The two Nigerians shortlisted for the 2015 edition of the prize are, Segun Afolabi, who was shortlisted for The Folded Leaf and a 2013 finalist, Elnathan John, who was shortlisted for Flying.
Other writers shortlisted for the prize are South African, F.T Kola, for A Party for the Colonel; South African, Masande Ntshanga, for Space and Zambian, Namwali Serpell for The Sack.
The shortlisting of the two Nigerian is a welcome development to many Nigerian writers after no Nigerian was shortlisted in the 2014 edition despite previously dominating the prize.
Mr. Afolabi was born in Kaduna but grew up in Canada, the Congo, Indonesia, Germany and Hong Kong. He won the 2005 edition with Monday Morning. His first novel, Goodbye Lucille, was published in 2007 and won the Authors’ Club Best First Novel Award in the UK.
Mr. John is a full time writer and best known for his political satire which he publishes on his blog. He is also very popular on Twitter. He was a finalist in the 2013 edition for Bayan Layi. Mr John’s writing has been published in Per Contra, ZAM Magazine, Hazlitt, Evergreen Review, and Chimurenga’s The Chronic. His first novel will be released in October by Cassava Republic.

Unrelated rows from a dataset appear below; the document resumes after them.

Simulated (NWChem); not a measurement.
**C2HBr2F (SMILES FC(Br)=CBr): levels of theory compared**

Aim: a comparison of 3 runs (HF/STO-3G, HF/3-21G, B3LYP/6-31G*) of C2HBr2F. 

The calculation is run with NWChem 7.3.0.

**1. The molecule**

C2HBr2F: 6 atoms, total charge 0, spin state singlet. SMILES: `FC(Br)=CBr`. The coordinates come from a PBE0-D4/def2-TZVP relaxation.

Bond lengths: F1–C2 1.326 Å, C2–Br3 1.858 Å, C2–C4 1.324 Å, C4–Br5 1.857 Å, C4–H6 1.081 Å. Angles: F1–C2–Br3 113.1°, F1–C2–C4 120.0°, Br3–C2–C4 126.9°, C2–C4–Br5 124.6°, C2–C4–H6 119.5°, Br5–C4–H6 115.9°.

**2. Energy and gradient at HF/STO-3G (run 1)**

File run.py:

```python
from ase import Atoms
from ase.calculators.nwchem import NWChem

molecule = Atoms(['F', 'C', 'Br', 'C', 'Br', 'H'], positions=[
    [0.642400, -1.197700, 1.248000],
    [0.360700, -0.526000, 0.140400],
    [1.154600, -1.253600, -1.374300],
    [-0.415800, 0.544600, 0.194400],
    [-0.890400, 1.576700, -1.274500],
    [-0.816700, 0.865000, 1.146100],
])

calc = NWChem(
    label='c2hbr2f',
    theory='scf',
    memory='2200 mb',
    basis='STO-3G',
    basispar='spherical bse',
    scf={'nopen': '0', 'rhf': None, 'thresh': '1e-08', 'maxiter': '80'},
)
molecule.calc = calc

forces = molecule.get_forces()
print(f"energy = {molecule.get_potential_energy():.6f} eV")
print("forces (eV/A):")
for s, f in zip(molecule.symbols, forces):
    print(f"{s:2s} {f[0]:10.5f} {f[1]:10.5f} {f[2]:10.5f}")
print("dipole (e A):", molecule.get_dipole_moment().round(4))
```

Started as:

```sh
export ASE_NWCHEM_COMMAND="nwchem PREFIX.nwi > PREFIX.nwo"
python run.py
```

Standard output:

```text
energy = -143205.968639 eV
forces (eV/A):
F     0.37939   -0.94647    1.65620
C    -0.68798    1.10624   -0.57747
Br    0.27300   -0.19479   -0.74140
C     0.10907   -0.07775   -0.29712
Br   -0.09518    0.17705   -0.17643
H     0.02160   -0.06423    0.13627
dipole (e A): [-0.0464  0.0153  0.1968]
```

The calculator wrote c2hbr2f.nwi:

Previous Nigeria winners of the prize are: Helon Habila (2001), Segun Afolabi (2005), E.C. Osondu (2009), Rotimi Babatunde (2012) and Tope Folarin (2013).
Each shortlisted writer receives £500 and the winner of the £10,000 prize will be announced at an award ceremony and dinner at the Weston Library, Bodleian Libraries, Oxford, on Monday 6 July.